Saturday, November 20, 2010

In the archives with the pistoleer

I don't get to spend nearly as much time in archives as some contributors to this blog, so it was a bit of a treat when I stopped by the Austin History Center to page through their biographical file on Ben Thompson. A month ago on this blog I wrote about Ben Thompson, so I was hoping to glean a little more insight into the character of this notorious Austinite.

Most of the material in the file fell into three categories, relatively recent tabloid articles from England on Thompson (aren't all newspapers in England technically tabloids?), Austin newspaper articles from a number of time periods, and what appeared to be grade school essays about the gunman.

There wasn't a lot of new information, and some of it was contradictory, or interpreted differently than other material I'd seen. For instance, an incident which one biographer took as evidence that Thompson ran a protection racket in Austin's vice district was passed off as just lighthearted drunkenness by another account.

One source said that after Ben Thompson's notorious shoot-out in San Antonio, his coffin was followed by hundreds of orphaned children. Not the children of his victims as you might first expect, but the benefactors of his charitable largess.

(I read in G.R. Williamson's biography that Thompson had travelled with Buffalo Bill Cody's wild west show for a time, wowing the crowds with his trick target shooting. He also arrested a woman who was traveling with the Lampasas Sheriff for wearing pants, something which was illegal at the time in Austin. Luckily, you can now go topless in this town should you so wish.)

The most enlightening part of Thompson's biographical file was how the press from Austin and the press in England tackled different narrative themes.
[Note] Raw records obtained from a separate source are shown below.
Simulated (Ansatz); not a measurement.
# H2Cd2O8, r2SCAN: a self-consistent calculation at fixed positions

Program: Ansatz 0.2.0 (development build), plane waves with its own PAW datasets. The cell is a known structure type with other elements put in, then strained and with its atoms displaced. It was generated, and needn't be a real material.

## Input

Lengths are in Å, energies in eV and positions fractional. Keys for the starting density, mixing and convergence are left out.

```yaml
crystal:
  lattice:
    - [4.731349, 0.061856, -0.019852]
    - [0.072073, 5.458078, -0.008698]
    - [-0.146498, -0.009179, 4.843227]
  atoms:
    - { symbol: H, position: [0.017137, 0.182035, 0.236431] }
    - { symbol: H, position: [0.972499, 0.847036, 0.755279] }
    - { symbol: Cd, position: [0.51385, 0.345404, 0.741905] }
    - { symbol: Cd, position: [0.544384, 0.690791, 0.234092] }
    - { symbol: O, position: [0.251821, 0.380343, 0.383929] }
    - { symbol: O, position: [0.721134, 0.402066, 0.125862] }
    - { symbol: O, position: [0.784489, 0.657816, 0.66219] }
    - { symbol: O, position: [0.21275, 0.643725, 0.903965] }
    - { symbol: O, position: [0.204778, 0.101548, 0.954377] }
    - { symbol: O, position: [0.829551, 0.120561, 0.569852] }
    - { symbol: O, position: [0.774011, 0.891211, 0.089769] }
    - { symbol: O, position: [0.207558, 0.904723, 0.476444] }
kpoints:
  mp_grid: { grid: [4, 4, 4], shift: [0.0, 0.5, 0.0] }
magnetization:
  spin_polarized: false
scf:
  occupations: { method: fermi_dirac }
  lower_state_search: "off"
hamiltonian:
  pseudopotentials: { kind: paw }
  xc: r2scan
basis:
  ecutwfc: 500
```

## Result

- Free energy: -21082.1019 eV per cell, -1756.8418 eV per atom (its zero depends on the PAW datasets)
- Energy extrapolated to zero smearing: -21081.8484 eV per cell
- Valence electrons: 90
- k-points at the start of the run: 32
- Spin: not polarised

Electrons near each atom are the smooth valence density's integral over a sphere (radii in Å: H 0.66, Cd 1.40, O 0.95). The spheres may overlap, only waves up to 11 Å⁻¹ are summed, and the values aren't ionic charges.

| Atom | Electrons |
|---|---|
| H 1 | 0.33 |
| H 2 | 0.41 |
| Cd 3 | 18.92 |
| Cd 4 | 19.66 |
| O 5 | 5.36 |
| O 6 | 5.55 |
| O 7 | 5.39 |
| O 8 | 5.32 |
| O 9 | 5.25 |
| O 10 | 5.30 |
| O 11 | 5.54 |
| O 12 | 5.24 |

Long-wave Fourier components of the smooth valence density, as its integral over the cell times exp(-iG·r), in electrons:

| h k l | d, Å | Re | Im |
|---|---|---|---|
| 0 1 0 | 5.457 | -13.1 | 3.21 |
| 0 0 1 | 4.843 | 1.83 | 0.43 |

The British articles (and there were about a dozen of them) all told the story of how a boy from Yorkshire went overseas into the distant and wild West and had fantastic adventures. So the stories they stressed had a tinge of exoticism and racial intolerance. They talked about Thompson pursuing Indians while a young man, something I don't remember reading in American accounts. They also stressed that as a boy Thompson wounded a black kid, shooting him in the buttocks with mustard seed (no American accounts mentioned that the victim was black, or that the victim was fleeing at the time of the shooting). The English papers also mention that Thompson probably left England because a slave stabbed his maternal aunt and Thompson had to care for the orphans.

And when Ben's brother Billy shot the sheriff of Dodge City, not only was that on purpose, but it was done with an English shotgun.

In 2000, the Daily Star devoted most of a page to Ben Thompson. A tiny photo of Thompson's grave (in the cemetery whose guidebook sparked my interest in him) came with the following caption: "Thompson - at one time a city marshal - came from Knottingley, but he was buried (right) in America's Wild West."

They don't mention that Thompson's Wild West grave is lit at night by lights shining from the University of Texas baseball field.

The Austin press wrestled with the dilemma of portraying Thompson as either criminal or hero, and had trouble fitting him into either category. On the occasion of the restoration of Thompson's gravestone in the 1980s, a paper called The Austin Citizen wrote an article explicitly addressing whether it was appropriate to celebrate Thompson. They quote Gaines Kincaid as summarizing Thompson's life with liberal parenthetical asides, "But even his worst enemies admitted that he was a kind-hearted man (when sober), a good husband and father (when sober) and, during his years as city marshal, he just about wiped out crime in Austin"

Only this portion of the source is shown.